18 See genealogical table.
19 Chronique de Nestor.
20 Although loth to introduce a fresh spelling for a word which has already been rendered in some dozen or more forms by English, French, and German historians, I have thought it best to follow the Russian orthography of this Slavonic title.
21 Karamzin, Solov’ev, Schiemann, Rambaud, Chronique de Nestor.
CHAPTER III
THE FEUDS OF THE HOUSE OF RURIK
The history of Russia during the next two hundred years is little more than a long chronicle of aimless and inconsequent feuds between the multiple Princes of the Blood—“the much-too-many” of their crowded little world—overlaid and beclouded with strange-sounding names recurring and clashing in a luxuriant tangle of pedigree, and further embarrassed by a perpetual shifting and reshifting of the family appanages. Here and there the figure of some particular kniaz stands out for a space from the ravelled skein that the old historians painstakingly wove upon the loom of their chronicles, but for the most part the student searches in vain for glimpses of the real life-story of Russia during this barren and over-trampled period.

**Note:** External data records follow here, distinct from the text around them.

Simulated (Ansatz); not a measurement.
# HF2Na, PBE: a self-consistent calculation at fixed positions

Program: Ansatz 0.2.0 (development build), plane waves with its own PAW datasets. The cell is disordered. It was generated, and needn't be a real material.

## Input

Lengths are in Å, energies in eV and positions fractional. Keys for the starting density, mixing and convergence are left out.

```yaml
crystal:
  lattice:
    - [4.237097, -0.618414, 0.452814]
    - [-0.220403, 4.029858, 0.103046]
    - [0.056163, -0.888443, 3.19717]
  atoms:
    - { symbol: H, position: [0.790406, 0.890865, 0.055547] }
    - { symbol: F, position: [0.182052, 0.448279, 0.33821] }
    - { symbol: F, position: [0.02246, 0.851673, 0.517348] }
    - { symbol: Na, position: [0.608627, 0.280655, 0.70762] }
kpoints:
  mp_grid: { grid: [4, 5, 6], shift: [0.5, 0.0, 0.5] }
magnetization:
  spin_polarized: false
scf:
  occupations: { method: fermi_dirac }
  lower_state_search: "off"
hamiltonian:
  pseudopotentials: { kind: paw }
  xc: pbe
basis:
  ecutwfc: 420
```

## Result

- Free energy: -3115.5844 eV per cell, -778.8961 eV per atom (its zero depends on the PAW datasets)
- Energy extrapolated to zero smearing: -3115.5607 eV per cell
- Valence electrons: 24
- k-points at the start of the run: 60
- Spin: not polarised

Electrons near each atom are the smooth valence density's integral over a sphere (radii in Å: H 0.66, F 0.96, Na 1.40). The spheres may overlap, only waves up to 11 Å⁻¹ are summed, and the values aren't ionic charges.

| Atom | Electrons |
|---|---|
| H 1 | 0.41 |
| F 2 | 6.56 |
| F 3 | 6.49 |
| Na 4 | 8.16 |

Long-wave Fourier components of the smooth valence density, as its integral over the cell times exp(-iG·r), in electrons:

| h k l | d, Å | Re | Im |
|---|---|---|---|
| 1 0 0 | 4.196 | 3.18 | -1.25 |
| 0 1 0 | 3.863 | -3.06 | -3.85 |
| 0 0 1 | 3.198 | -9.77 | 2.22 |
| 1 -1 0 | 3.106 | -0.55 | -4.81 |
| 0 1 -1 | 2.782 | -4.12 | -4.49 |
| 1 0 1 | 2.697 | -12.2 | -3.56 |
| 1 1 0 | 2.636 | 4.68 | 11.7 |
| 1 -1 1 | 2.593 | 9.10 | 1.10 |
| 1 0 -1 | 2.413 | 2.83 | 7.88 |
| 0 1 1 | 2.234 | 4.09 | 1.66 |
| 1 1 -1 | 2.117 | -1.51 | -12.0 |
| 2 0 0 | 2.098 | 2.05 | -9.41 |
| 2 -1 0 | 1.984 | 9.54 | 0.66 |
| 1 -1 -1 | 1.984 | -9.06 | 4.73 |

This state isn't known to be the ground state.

The city of Kiev, carrying with it the dignity of the Grand-princedom and the nominal authority over the whole realm, was the key-stone of the body politic as Yaroslav left it, but the loosely-ordered theory of succession which obtained in the Slavonic world led to a perpetual dislocation of this local and ill-defined supremacy, and robbed the arch-throne of any chance of making good its claimed dominion over the other units of the State. Under Isiaslav I. and the brothers, son, and nephew who succeeded him in promiscuous order,22 Kiev became merely a focussing point for the profusion of quarrels and petty revolutions which were set in perpetual motion by the restless ambition of the neighbouring Princes of Polotzk, Smolensk, and Tchernigov. The last-named province passed into the possession of Oleg Sviatoslavitch23 (nephew of Isiaslav), and from him sprang the house of Olgovitch, which held the fief of Tchernigov for many generations and convulsed South Russia again and again in its attempts to grasp the throne of Kiev, this hereditary feud of the Olgovitchie with the branch of Vsevolod being the most understandable feature of the prevailing strife-storms of the period. A factor which might have been supposed to make for unity and self-help among the detached Russian rulers, but which instead frequently served to complicate the distresses of the country, was the appearance in the south-east, shortly after the death of Yaroslav, of a new enemy, rising phœnix-like on the ruin of the Petchenigs. The Polovtzi, or Kumans, a nomad race of Turko origin, were even fiercer and more cruel than the tribe they had replaced, and their fighting value was such that the princes, though frequently banding in short-lived leagues against them, were often tempted to invoke their aid in pressing family quarrels, and even stooped to mate with their chieftain women—a woful falling away from the bridal splendours of the Court of Yaroslav.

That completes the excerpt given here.